With that, as his audience wrestled manfully with his lactose riddle, he was happy to lean back with an air of self-satisfaction that he had got something off his chest and to now take the locals’ earnest questions about 4-2-3-1, Maicon’s lack of form and Eto’o’s greatness.

You could hardly blame him for his rant. The man who achieved the greatest European Cup final comeback triumph in history, reached another Champions League final and won an FA Cup too, has had to suffer all the wild Anfield revisionism from afar and it has got under his skin.

He knows all about it, not presumably because John the Milkman tells him, but because he has been “monitoring carefully” everything that has gone on at the club since he left in the summer. Once Benitez was their Rafatollah; now the Spaniard has to see them cheering a smoothie in a suit.

The other week, Benítez offered a long interview to an Irish newspaper in which he maybe foresaw the backlash to come. In it, he was adamant that he had never lost the Liverpool dressing room and poured scorn on Purslow’s public pronouncement that his exit was “about as clear-cut a case of mutual consent as I have ever been involved in”, suggesting that his hand had been forced by the Anfield hierarchy.

He seemed for all the world like a man who has yet to get his beloved Liverpool out of his system, revealing that his home in the Wirral is “the only one we have” and also tellingly: “Liverpool is my home and I will come back.”

For the moment, he could be forgiven for feeling as if he is being crushed between two heavyweight histories; weighed down by the Liverpool saga on one side and stamped on here by the ghost of Jose Mourinho.

A local reporter loved all the milk stuff, he told me, because they only usually got five minutes of vaguely useable stuff from Rafa, who may speak fine Italian but reveals nothing and can’t hold an audience. Ah, but Jose; it was always a mesmeric half hour! They wail about Mourinho as if they’ve mislaid their youth.

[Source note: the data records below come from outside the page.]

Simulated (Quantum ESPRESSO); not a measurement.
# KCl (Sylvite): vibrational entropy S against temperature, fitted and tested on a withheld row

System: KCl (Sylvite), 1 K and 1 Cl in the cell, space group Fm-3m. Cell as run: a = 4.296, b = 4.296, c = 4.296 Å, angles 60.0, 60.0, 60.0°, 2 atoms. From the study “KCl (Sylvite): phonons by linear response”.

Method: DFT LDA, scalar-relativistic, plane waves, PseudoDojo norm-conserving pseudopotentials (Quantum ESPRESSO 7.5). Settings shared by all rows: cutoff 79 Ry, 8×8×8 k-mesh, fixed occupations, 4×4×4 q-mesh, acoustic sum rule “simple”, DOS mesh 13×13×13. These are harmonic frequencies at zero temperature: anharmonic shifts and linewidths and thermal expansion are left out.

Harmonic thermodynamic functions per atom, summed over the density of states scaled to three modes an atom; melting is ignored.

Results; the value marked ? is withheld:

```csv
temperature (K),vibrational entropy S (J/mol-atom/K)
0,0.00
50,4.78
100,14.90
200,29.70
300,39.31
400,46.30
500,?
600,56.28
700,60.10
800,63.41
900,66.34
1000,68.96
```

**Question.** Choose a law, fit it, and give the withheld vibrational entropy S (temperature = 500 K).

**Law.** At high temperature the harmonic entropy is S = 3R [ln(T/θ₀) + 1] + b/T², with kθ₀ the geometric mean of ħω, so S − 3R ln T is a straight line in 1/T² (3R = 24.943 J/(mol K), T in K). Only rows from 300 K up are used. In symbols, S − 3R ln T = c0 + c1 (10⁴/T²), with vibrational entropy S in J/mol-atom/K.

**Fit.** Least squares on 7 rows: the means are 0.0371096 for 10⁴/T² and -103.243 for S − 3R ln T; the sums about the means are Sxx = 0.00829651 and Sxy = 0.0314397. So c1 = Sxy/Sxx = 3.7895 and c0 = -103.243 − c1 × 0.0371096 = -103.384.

So how can Benítez top the treblemeister? Well, he can’t really. But a bit like Brian Clough did when lecturing the previous Leeds manager Don Revie, he vows to win prizes better, more attractively than he who shall not be named. “The players are happy because we are trying to play more football, more on the floor, the passing is better,” he said recently.

Not yet, it isn’t. Benitez’s Inter, after a mixed start, have still convinced no one, just as Benitez’s mixed Liverpool did not convince everyone either. Early days but at least here, they recognise him as a very fine football coach, not a human wrecking ball. Rafa will soar again; you can raise a pinta to that.